2. The video decoder of claim 1 wherein the vector read data in the first read orientation corresponds to matrix data in one of the plurality of rows of the matrix memory.
3. The video decoder of claim 1 wherein the vector read data in the second read orientation corresponds to matrix data in one of the plurality of columns of the matrix memory.
4. The video decoder of claim 1 wherein the plurality of operational instructions further includes at least one vector write instruction that includes vector write orientation data;
wherein the matrix memory stores vector write data in a first write orientation when the vector write orientation data has a third value and that stores vector write data in a second write orientation when the vector write orientation data has a fourth value.
5. The video decoder of claim 4 wherein the vector write data in the first write orientation corresponds to matrix data in one of the plurality of rows of the matrix memory.
6. The video decoder of claim 4 wherein the vector write data in the second write orientation corresponds to matrix data in one of the plurality of columns of the matrix memory.
7. The video decoder of claim 1 wherein the encoded video signal is encoded in accordance with a VP8 coding standard.
8. A method comprising:
generating entropy decoded (EDC) data from an encoded video signal;
generating a decoded video signal from the EDC data, via a plurality of vector processor units, in response to a plurality of operational instructions including at least one vector read instruction that includes vector read orientation data, wherein at least one of the plurality of vector processor units operates by:
storing matrix data in a matrix memory corresponding to a plurality of rows and columns;
generating vector read data in a first read orientation when the vector read orientation data has a first value; and
generating vector read data in a second read orientation when the vector read orientation data has a second value.
9. The method of claim 8 wherein the vector read data in the first read orientation corresponds to matrix data in one of the plurality of rows of the matrix memory.
10. The method of claim 8 wherein the vector read data in the second read orientation corresponds to matrix data in one of the plurality of columns of the matrix memory.
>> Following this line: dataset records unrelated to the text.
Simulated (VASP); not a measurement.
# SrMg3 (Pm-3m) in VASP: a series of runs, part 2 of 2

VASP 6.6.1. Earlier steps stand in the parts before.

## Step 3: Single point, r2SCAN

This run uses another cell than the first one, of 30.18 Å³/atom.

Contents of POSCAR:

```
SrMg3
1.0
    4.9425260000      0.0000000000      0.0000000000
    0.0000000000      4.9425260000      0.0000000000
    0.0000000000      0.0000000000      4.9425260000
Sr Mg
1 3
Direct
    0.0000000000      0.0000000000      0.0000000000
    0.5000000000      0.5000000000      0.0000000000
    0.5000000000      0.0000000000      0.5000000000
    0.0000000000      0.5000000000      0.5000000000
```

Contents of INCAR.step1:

11. The method of claim 8 wherein the plurality of operational instructions further includes at least one vector write instruction that includes vector write orientation data, and wherein the at least one of the plurality of vector processor units operates by:
storing vector write data in a first write orientation when the vector write orientation data has a third value; and
storing vector write data in a second write orientation when the vector write orientation data has a fourth value.
12. The method of claim 11 wherein the vector write data in the first write orientation corresponds to matrix data in one of the plurality of rows of the matrix memory.
13. The method of claim 11 wherein the vector write data in the second write orientation corresponds to matrix data in one of the plurality of columns of the matrix memory.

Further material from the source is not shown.